Brian Wilson looks out of his store at Rideau construction (Photo © Priscilla Hwang)

Brian Wilson looks out of his store at Rideau construction (Photo © Priscilla Hwang)

It’s noisy. It’s dusty. It’s messy.

That’s how Brian Wilson, manager of Nestlé Toll House Café on Rideau Street, describes the unpleasant construction that has been disrupting his new business.

Rideau Street is a major transit line for pedestrians, buses, and cars in Ottawa. Rideau Centre, on the busy thoroughfare, is an important hub for people travelling to and from their destinations.

Both the mall and street have been undergoing major reconstruction this past year.
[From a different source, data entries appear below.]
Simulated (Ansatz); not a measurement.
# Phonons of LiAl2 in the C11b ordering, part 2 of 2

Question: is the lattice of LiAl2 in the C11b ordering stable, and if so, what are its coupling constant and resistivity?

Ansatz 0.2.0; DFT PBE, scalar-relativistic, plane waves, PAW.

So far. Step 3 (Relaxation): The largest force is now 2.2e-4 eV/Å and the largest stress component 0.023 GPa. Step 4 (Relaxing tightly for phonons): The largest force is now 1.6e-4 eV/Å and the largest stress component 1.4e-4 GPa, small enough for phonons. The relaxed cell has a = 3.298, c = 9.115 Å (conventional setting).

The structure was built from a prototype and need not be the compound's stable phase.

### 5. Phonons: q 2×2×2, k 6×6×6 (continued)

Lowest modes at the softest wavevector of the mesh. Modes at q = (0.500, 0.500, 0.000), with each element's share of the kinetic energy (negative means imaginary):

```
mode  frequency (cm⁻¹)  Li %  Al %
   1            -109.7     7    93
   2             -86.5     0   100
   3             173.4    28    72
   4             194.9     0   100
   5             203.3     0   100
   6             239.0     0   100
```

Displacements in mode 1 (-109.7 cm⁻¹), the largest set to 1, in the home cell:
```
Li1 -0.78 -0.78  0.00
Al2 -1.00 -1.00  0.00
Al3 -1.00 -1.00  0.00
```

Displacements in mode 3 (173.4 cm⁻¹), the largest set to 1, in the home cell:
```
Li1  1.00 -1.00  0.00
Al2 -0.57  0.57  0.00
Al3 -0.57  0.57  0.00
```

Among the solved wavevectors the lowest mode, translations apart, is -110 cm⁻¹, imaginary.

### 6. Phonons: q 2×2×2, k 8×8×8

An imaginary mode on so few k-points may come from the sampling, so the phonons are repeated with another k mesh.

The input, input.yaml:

“It’s a little inconvenient when you’re trying to get into and out of the Rideau Centre,” said Jessica Muus, a student at University of Ottawa who travels through the mall on her way to and from class. “The doors are often blocked off and the bus stops crowded.”

The street construction began in March and the mall has been going through a series of projects since October 2013.

John Pilon is a construction worker who’s been working in Rideau Centre for the past six months.

“We do a lot of night work. If it’s noisy we have to do it after hours,” he said. “We start from 9:30 at night to 6 o’clock in the morning,” Pilon said.

But walking in and around the mall mid-morning, the noise is still obtrusive.

 

 

“It’s very loud,” said Jason Sousa. He’s been using transportation through Rideau Street for three years now. “I’ve got to admit it’s not very pleasant being around this area, but once I get on the bus, I don’t think about it anymore. You just have to go through it you know?”

Sousa also called the construction “visual pollution.”

Wilson agrees.

“It’s a visual distraction for a lot our customers,” he said. “Looking outside, we have dumpsters right beside us. They’re dumping loads and loads of garbage down every hour.”

Nestlé Toll House Café had its grand opening in November.

“It’s kind of a catch-22 because we’re excited to have a new location and it’s a flagship location,” said Wilson. But he said it hurts that the construction “is right beside us.”

Employees mop up the floors of the café every hour from the dust brought in by customers, said Wilson. “People are tracking in dust from the construction site, and not from walking on it but just from the sidewalks.”

“It’s a very attractive, clean place,” said John Petrolias, who decided to try Nestlé Toll House Café Tuesday. “But there’s a problem. Not only does the construction look ugly, but it makes it hard to walk around especially when it snows or rains.”

For business owners like Wilson, the construction is more than just a noisy nuisance. He deals with customer complaints and his business suffers.

“It’s also a traffic concern. What I’m finding is that we have buses turning, a lot of trucks unloading right outside our store here,” he said. “It’s chasing a lot of customers away.”

 

Officially, construction on Rideau Street will end on Dec. 5, according to a spokesperson from Coun. Mathieu Fleury’s office.

Substantial construction underground has been completed and landscaping and street furniture (like benches, streetlamps, and bus stops) will be installed mid-December, Fleury’s spokesperson said.

But that still leaves overhead hydro wires to be removed in January, hydro poles that will be removed in the spring, and finally sidewalk replacements after that, according to Fleury’s office.

“We get a lot of tourists in here as well and I’m almost surprised that they ventured this far up Rideau Street because if I was in their shoes, I might get to the mall but I certainly wouldn’t walk past it when I see the walls and walls of covered sidewalk,” said Wilson.

Construction on the Rideau Centre will continue until 2016.

“Construction is a dusty business,” said Wilson. “It’ll be nice when it’s done.”